From the desert, I broke my tabi heels. My old family gathered in a spacious ring of folding chairs surrounding a barren fire pit, when suddenly, a large crunch rippled through the dry air of our campsite. I look down at my feet, my ankles bent at a precarious angle. The hallowed mahogany wedge of the boot split clean at the heel, a sudden snapping of wood like brittle bones. Staring down at my ankles, still bent, a clean slit separating what once was a beautiful shoe. The white paper-striated tabi boot lies folded against the ground, dirtied with desert sand.
Before the incident, I was sitting with Papa at the countertop of an old hut, not unlike the beehive desert huts of Star Wars. We were eating our porridge, behaving. It was familiar. And my mood was not particularly affected.

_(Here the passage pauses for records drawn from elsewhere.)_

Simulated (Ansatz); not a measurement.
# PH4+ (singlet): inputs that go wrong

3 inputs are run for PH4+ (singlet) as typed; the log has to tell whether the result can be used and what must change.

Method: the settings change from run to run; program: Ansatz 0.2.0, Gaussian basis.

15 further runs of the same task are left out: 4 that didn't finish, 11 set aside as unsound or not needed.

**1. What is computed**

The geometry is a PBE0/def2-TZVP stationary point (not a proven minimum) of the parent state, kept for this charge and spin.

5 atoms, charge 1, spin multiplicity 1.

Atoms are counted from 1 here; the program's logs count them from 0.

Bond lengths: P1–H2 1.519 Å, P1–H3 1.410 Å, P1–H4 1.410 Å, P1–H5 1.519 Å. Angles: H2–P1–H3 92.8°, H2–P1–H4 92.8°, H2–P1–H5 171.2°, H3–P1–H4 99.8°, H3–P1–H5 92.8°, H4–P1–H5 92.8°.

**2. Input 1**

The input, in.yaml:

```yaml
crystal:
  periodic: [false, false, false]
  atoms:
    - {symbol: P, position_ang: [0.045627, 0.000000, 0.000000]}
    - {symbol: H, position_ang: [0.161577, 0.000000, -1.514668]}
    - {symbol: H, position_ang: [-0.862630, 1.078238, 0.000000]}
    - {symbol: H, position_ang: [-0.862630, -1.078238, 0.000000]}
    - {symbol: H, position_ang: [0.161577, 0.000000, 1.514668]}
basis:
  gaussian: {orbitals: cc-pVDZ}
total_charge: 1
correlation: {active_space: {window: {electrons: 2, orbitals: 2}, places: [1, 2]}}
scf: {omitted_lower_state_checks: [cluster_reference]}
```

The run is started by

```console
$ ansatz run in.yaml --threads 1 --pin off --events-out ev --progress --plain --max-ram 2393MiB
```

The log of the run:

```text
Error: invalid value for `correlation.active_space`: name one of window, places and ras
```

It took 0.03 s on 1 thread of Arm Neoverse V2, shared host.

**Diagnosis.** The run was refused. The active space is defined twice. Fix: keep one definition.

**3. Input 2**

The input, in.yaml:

After my wedge heel cracked from my tabi boot, it was not fully separated, just dangling on by a thread of hope as I dredged the treacherous desert march back to our town. My family was far ahead; I was left behind, slowly hobbling on my broken boots.
On the path back to town, I see the biggest butterflies that I have ever seen. They had black, bat-like bodies and large, colorful, expanding wings that had a black outermost layer and four rainbow layers inside: magenta, blue, orange, and green. From a distance, the creatures looked beautiful and magnificent. Up close, their faces were scary. Much more like pterodactyls than a beautiful butterfly. Along the lonesome path, the prehistoric butterfly was stationed, feasting on a bloody victim.
As I walked in between stations of terrifying, beautiful predators, I had a GUT feeling that my fate was saved; these butterflies wouldn’t hurt me. Rather, they were my protectors, disguised as terrible creatures, though indisputably, they were my fearless teachers. To be a predator and feast on the blood. You can still save your pretty face.
Life of pain rewinding before my eyes, I am back in Bolivia, streets eroding yet never fully built.
When the no-man’s land dirt roads eventually formed into a barbed wire fence protecting uncared-for paneled homes, the path diverges. I go left and lose the destination, a slight panic forming in my chest when it occurs to me that I have lost my family. They walked so far in front, never looking back to see if I was still with them, though it didn’t take long for me to correct my error and find a new home.
Home was found in my beautiful friend, Cam Rose, who now replaced my folks in the dream. We found a house and took care of one another inside it. Despite being in some Jungian alternate reality desert, which I subconsciously associate with Bolivia, once I was in the safety of seclusion with Cam Rose, I was back in the modern world, comfortably venting about the day I had spent at a primordial wasteland of my own making, in the spacey company of the ghosts of my past.
In my lamentation of the day, I find myself rejecting the criticism that I shouldn’t have worn Margiela Tabis to the desert because they were already worn, irrelevant second-hand designer boots from Depop.
My shoes, bags, and jewelry are designer, though I am still deep in the Desert. Far from home, detached from reality. Relationships broken beyond repair, like the wedge of an old shoe, dust to dust, ashes to ashes. Mirrored friendship bandages a starving inherited wound. Deep in denial, I deserted my past.